Spiros Chairetis (DPhil, Oxford University 2021) is currently (2023) a postdoctoral Researcher in the Department of Communication, Media, and Culture at Panteion University and will be Marilena Laskaridis Visiting Fellow at the University of Amsterdam in the spring semester of 2024. He co-edited the special issue Introduction to Greek Television Studies: (Re)Reading Greek Television Fiction Since 1989 (2019) and wrote the poetry collection Ο γοργόνος & άλλα πλάσματα / The merman & other creatures (Thraca, June 2023). He is finishing a monograph titled Greek Television Comedy: Resilient Texts, Queer Readings. His current research focuses on queer theory, the relationship between Greek television fiction and its audiences, and the consumption of past television texts through different social media platforms.

Carl Mauzy: German occupation photography in WWII Greece. An examination

The project looks at the photography taken by German soldiers during Germany’s occupation of Greece in 1941-1944. Such photography is an underexplored aspect of Greece’s World War II social and cultural history, that has only recently begun to be explored. To pursue this project, I will look at the photographic archive of Karl Rauscher which is housed at the NIOD in Amsterdam. Rauscher was a member of the Luftwaffe stationed in Greece during WWII. Rauscher photographed extensively during his stay in Greece, documenting the daily routine of the German occupiers, visits to archaeological sites as well as the Greeks he encountered. By studying Rauscher’s war time pictures of Greece, I will investigate what place such images can have in the historical narratives and cultural memory of Greece, and more broadly in the historiography of WWII, taking into account the visual practices of the perpetrator. Furthermore, I will examine how the amateur nature of Rauscher’s photographs might allow us to examine these images as instantiations of multiple histories, beyond a dichotomy of perpetrator/victim.
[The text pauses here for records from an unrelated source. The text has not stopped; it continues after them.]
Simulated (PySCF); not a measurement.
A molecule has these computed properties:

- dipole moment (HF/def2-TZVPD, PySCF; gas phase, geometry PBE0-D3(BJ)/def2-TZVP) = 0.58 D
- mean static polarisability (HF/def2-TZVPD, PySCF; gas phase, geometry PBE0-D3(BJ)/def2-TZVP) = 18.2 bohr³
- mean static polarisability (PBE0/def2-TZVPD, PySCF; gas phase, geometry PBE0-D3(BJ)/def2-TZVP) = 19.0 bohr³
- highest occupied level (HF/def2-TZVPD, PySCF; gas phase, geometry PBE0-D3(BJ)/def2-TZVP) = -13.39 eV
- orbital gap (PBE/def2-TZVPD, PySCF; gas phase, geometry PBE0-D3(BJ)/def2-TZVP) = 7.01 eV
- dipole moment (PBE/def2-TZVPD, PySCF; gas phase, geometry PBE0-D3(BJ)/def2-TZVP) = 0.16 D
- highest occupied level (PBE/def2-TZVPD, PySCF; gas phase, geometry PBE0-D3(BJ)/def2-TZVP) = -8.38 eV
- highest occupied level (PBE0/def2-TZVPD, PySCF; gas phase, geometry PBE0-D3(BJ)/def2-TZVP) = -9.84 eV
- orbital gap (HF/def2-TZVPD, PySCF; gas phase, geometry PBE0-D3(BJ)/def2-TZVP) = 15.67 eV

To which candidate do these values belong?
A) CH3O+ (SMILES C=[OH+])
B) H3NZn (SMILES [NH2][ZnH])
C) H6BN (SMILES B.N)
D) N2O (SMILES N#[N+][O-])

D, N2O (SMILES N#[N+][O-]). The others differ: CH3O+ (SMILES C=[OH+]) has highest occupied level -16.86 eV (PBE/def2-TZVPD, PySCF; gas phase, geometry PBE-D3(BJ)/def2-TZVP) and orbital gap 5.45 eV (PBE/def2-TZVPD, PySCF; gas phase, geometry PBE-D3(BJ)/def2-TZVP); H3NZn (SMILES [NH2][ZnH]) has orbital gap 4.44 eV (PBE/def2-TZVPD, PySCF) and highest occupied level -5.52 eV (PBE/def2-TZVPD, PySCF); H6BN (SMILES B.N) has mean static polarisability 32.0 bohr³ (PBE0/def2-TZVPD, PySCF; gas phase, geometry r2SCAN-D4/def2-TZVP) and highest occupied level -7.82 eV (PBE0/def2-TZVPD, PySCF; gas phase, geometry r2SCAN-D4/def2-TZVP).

Carl Mauzy holds a PhD from King’s College London, where he studied photographic visualizations of collective identities in Greece during the first half of the twentieth century. Previously he worked as a producer and curator at the National Museums of World Culture in Sweden. His academic research focuses on visual approaches to history, photography’s role in historical imagination, and the history of modern Greece.